From Socialist Appeal, Vol. III No. 32, 12 May 1939, p. 2.
Transcribed & marked up by Einde O’ Callaghan for the Encyclopaedia of Trotskyism On-Line (ETOL).

Two mergers involving four C.I.O. unions are taking place this month.

After a long campaign by the Fur Workers union, the National Leather Workers Association recently voted to join with the furriers in a proposed International Fur and Leather Workers Union of the United States and Canada.

This week-end the fur workers, opened their convention in Atlantic City. Approval of the amalgamation which its executive board recommends is considered a foregone conclusion.

The Fur Workers convention is openly and flagrantly dominated by the Stalinists, headed by the notorious Ben Gold, president of the union.

Factional Capital

Gold expects to make much factional capital out of the merger. The Daily Worker informs the unsuspecting world that this merger, according to Mr. Gold, will join 100,000 workers together. Convention delegates are being told the same thing.

The C.I.O. News, however, claims no more than 50,000 members for the furriers and 4,500 for the leather workers. Gold’s exaggerations are designed to bolster his fading prestige in his own union.

This beloved leader of the masses obtained a measly vote of 252 out of 3,500 members in his own local union as delegate to the convention!

His whole administration is so utterly bankrupt that only a tragic mistake in tactics by progressive forces returned his clique to power. Gold’s election maneuvers were so revolting (ruling members out of voting rights, denial of impartial watchers at election booths, etc.) that the progressives decided to boycott the election.

Less than 1,400 members in the New York area out of 15,000 voted in this election. Progressives within the leather workers know these facts. They realize that within the proposed International Fur and Leather Workers Union, Gold and his Stalinist machine will seek to gain complete domination over the leather division.

On the other hand, the merger enables the progressive forces within both divisions to unite and oust the bankrupt Stalinist misleadership.

Another Merger

A merger between the United Textile Workers Union and the Textile Workers Organizing Committee is scheduled at the five-day national conventions of these organizations in Philadelphia on May 15.

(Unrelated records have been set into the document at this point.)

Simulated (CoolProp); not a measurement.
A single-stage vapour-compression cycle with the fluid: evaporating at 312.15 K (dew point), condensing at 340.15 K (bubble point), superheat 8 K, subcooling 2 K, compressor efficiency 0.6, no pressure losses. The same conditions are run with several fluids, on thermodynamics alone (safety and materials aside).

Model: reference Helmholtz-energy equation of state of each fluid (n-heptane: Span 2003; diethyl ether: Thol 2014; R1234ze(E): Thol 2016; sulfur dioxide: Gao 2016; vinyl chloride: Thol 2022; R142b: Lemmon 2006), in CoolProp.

Motive behind the sudden display of democracy on the part of the Hillman machine is the attempt to offset the reactionary split from the C.I.O. of Francis J. Gorman, former vice-president of the U.T.W.U. with a small group of locals.

Since the hosiery workers federation and the dyers federation, both strongly entrenched in their respective industries, will participate in the convention of the T.W.O.C., it should be lively. It will take a lot of patching up behind the scenes to remove some of the antagonism we’ve heard expressed against the Hillman machine.

Under present plans, the textile union and the T.W.O.C. locals will each hold a separate convention for a few days, until the proposed merger is approved. Then they will unite into a single convention.

Chief bone of contention at the textile convention will be the scramble for paid jobs. Lack of finances prevents Hillman from settling such problems the easy way: a job for every official.

Among the other tragedies of the C.T.O. is the fact that the textile industry drive didn’t live up to advance expectations. Out of 1,250,000 workers the T.W.O.C. now claims 200,000 under contract (a year ago, the figure of 500,000 used to be tossed around blandly.) Another 176,000 workers will be covered under contracts now being negotiated, the union claims.

Planning of a serious organizing drive should be one of the big jobs of the merged unions. Over 120,000 textile workers will get wage increases under the wages and hours law in July. An aggressive campaign centering around the fact that C.I.O. pressure brought this benefit could bring these workers into the fold.